Saturday March 7, 2009:

I read the section on food in the introduction to the Lonely Planet Guide to Africa and did something just short spitting on the book and throwing it across the room.  It was extolling the delights of the many and varied grains and root vegetables that are pounded into mush (amazingly from East to West, North to South!) and the stews (fish or goat or chicken!) with which they’re eaten.

Our favourite and most painful daydreams are about food – big macs or club sandwiches or anything crispy and fresh or "Porridge!" Sam loves to say, as we're eating our regular morning porridge, which we also hate now.  We’ve planned every meal for at least the first two weeks of our return to Canada.

We decided to take the quick trip to Kpandu today to see if we could find working internet, even though we were warned by Paul that it would be disappointingly slow.  The trip is really less about this than getting away from the village, where it will be almost too hot to sit around and certainly too hot to risk being co-opted into work.   (We are a proud example of volunteers.)  We think that it's possible that the only restaurant in town is a place called "Roses" where we came with Edward on our way back to the village during our Excursion.   There we had something called a Club Sandwich and a Complete Salad, both of which were definitely weird but sort of not awful, so maybe we'll get them again.   (As far as we can tell there's no lettuce in Ghana, and so anything green is usually cabbage and any salad is usually coleslaw, unless it's Florence's/Paul's and then it's fishy.  So the Club Sandwich that we had was actually just coleslaw and the standard fried chicken between three pieces of the weird sweet bread.  Like I said, not awful, but not great.)

When I checked my email in Kpandu I’d received a note from Mum about the heat.  On Wednesday I called home to wish Dad a happy birthday and (as they stood on the breezy summit of Blue Mountain) I told them how I was essentially sitting in my underwear and still couldn’t keep myself dry.  It’s the humidity that’s the real killer and that’s something we can’t get a measure of.  We’re assured though that it sits at a constant 80% or so, or higher.  According to Mum the weather network pegged it at 28°C at 3:00 am on Thursday in Accra, with 84% relative humidity making it feel like 41°C in the middle of the night.   She recons that 34°C must then feel like 50°C.

At 2:00pm on Saturday March 7th I measure 42°C on the thermometer while walking back on the road to the farm, before a relative humidity that must be at least 80%.   I measured the same on my lap in the front seat of the tro-tro coming back from Kpandu.  What does that make it?

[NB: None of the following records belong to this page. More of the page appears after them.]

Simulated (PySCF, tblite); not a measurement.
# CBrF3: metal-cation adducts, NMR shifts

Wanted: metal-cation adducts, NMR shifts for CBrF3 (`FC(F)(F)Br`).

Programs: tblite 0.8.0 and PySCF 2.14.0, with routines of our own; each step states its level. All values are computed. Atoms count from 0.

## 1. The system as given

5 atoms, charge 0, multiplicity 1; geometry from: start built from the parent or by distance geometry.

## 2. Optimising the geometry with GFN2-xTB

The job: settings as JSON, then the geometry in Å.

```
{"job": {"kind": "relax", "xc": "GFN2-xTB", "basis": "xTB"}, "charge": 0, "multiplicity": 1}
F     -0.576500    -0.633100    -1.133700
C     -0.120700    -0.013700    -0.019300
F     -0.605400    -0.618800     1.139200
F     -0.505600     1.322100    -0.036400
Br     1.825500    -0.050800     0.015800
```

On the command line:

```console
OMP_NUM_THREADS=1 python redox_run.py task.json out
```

Paul didn’t return tonight and so we’re still without showers.  Day 5.   The club sandwiches were indeed weird again and pretty unsatisfying.   We thought we’d try something else on the menu but we’re learning that a menu in a Ghanaian restaurant is less a list of things that are available to eat than it is a list of things that might have been once made in this or possibly some other kitchen.  We noticed that these club sandwiches had egg in them, and decidedly less chicken.  We also tried a Tomato Salad which didn’t disappoint – it appeared to be what it said it was and so we had what I think might have been our first veggies in a week.   I might also be suffering from a lack of fruits and vegetables in addition to a lack of water.  Knowing this, I still have trouble eating or drinking much and I had my ever-present stomach-ache by the time we arrived back at the farm.

Sunday March 8, 2009:

Things went from bad to worse last night with my stomach and I spent most of the night either pacing the driveway, curled up on the floor in a corner of our room (I was too uncomfortable to lie down), or in the bathroom.  I will admit that I cried – from exhaustion and from hunger pains that may actually be indigestion since neither food nor water seems to quench my apparent hunger and thirst.  I took some pills and eventually things improved, but not before the stomach pains made me throw up – once in a bucket in our room and another time in the bathroom after which I briefly blacked out and fell (not far) to the floor and forgot where I was.

Luckily we have nothing pressing to do today except wait on Paul and more pure water for drinking (we’ve run out and as a replacement Chachu’s brought us some bags of water that are either very old or have somehow otherwise taken on the powerful taste of the plastic and so they’re basically undrinkable).  I am feeling tired but significantly better.  The weather is about the same – hotter than hot and getting hotter.

When Paul returned this afternoon he brought drinking water and we headed off to the hotel for a drink.   I opted for Fanta (one standard 600mL bottle of beer is usually more than enough for me and sometimes Paul serves us two) but Sam saved me and Paul’s disappointment by drinking beer as well.  While we were sitting at the hotel it started to rain! It rained and rained and rained and I started dreaming of showers again.  At day 6 without water, they can’t be far away, can they?  (We would wait until Wednesday – Day 8.)

At EDYM village after the storm I measured 25°C!!  Today marks our exact halfway point in this stay.  Five weeks down, five more to go.